Posts Tagged ‘Debt’

Construction of the New York City Subway System

November 19th, 2022

Origins and the Elevated Railways:

What happened below was the result of what happened above.

Measuring a meager two miles wide by 13 miles long, 23-square-mile Manhattan Island grew into one of the world’s most populace cities. Like a cohesive trunk, it grew four other branches, or boroughs, in 1898, which stretched to Brooklyn, the Bronx, Queens, and Staten Island, and became unified as New York City.

Although its insular status would have logically dictated the opposite, this jigsaw puzzle of land parcels, sandwiched between the East and Hudson rivers, was quickly fed by the Erie Canal and its bustling, East Coast ports.

Lower Manhattan, incubating most of the city’s businesses and industry, grew ever-denser and needed a frequent, low-cost means of access for its workforce, yet the obstacles to its creation were many.

Because electricity as a source of motive power had yet to become a viable option, traditional steam engine technology would forcibly have to be used, yet it was ill-suited toward anything but short, underground tunnel passage and would therefore be relegated to outside, elevated track.
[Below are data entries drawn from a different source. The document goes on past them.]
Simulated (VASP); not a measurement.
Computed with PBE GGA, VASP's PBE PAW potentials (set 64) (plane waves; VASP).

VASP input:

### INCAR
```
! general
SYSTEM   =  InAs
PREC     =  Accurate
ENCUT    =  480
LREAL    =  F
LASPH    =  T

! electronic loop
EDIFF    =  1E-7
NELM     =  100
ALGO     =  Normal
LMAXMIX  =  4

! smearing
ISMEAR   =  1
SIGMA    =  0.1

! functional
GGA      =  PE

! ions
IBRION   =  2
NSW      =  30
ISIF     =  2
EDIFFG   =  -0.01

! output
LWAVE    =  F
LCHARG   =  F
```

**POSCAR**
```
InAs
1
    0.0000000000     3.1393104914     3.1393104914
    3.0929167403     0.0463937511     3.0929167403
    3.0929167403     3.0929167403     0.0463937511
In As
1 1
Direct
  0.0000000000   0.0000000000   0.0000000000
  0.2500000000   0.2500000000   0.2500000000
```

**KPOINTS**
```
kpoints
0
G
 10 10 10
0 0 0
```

Financial hurdles were likely to be considerable, and few would be willing to inject such a massive capital outlay into a transportation mode that had yet to be tested. Who, in the event, would own such a network and, even if its costs could be covered, how high would its fares have to be to do so?

Any street-level usage by track-plying trains would obviously require significant approvals, permits, and contracts from city, state, and governmental agencies and regulators.